On Thu, May 12, 2022 at 9:54 AM Michael Lazin via plug <plug@lists.phillylinux.org> wrote:
I have gotten my hands on what I believe is a base64 encoded script from the Revil ransomware group and only the variables are encrypted and when I decrypt them I get random ascii characters that if I am right should be convertible into Russian so I can see the variable names, but I don’t know how to convert them.  Can someone please give me a recommendation on how to do it with Linux?


I think I understand what you are asking, you have base64 encoded data which you believe is cyrillic identifier names in this ransomware script. If this is the case, you have some terminology wrong which may be a source of confusion. You do not want to actually "convert" anything from ASCII to Cyrillic, this is actually not possible to do since ASCII doesn't contain any cyrillic characters. Instead, you have characters encoded with some unknown encoding that _does_ support cyrillic being incorrectly displayed on your PC as if they were ASCII (probably as boxes with hexadecimal inside or question marks or just garbage). To display them correctly, you want to set the text encoding of your editor (or terminal) to an encoding that matches those identifiers, then you can work on converting them into something easier to deal with (like utf-8).
You will also need a font that has cyrillic characters, just knowing the correct encoding doesn't help if you don't have a font with cyrillic characters in it.

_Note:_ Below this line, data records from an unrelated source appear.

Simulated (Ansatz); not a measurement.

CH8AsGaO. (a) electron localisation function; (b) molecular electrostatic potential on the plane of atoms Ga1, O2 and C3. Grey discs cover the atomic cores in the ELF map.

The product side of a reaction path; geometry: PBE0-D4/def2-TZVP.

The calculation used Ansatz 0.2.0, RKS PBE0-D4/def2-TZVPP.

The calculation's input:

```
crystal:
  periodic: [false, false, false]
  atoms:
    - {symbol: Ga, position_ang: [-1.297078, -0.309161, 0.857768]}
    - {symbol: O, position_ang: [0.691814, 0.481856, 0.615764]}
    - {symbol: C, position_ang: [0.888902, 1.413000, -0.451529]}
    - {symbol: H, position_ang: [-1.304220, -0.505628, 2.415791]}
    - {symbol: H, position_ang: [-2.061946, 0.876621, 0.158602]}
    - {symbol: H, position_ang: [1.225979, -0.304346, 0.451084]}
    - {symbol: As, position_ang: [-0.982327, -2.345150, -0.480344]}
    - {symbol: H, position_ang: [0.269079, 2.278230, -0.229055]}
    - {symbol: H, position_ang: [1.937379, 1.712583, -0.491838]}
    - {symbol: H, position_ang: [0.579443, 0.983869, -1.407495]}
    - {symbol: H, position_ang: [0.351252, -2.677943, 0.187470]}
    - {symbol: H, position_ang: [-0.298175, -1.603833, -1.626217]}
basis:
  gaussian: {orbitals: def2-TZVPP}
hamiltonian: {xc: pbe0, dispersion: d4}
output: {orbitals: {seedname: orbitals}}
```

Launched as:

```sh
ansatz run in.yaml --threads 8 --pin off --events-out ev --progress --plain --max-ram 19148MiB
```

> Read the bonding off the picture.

It could be helpful if you posted some of the base64 here, that way we could take a look at it and probably help you identify the encoding used. If you don't want to do that, there is a neat python script called chardet (https://pypi.org/project/chardet/) which tries to guess unknown character encodings. I have only used it with chinese text, but it should help with your cyrillic text as well. You would probably want to isolate just the unknown encoded text before running it through chardet to get the best result, but it might work anyway if you just give it the whole thing.
It might also help if we knew which application you were using to view these decoded identifiers, for instance, which text editor or terminal emulator if you are on the command line.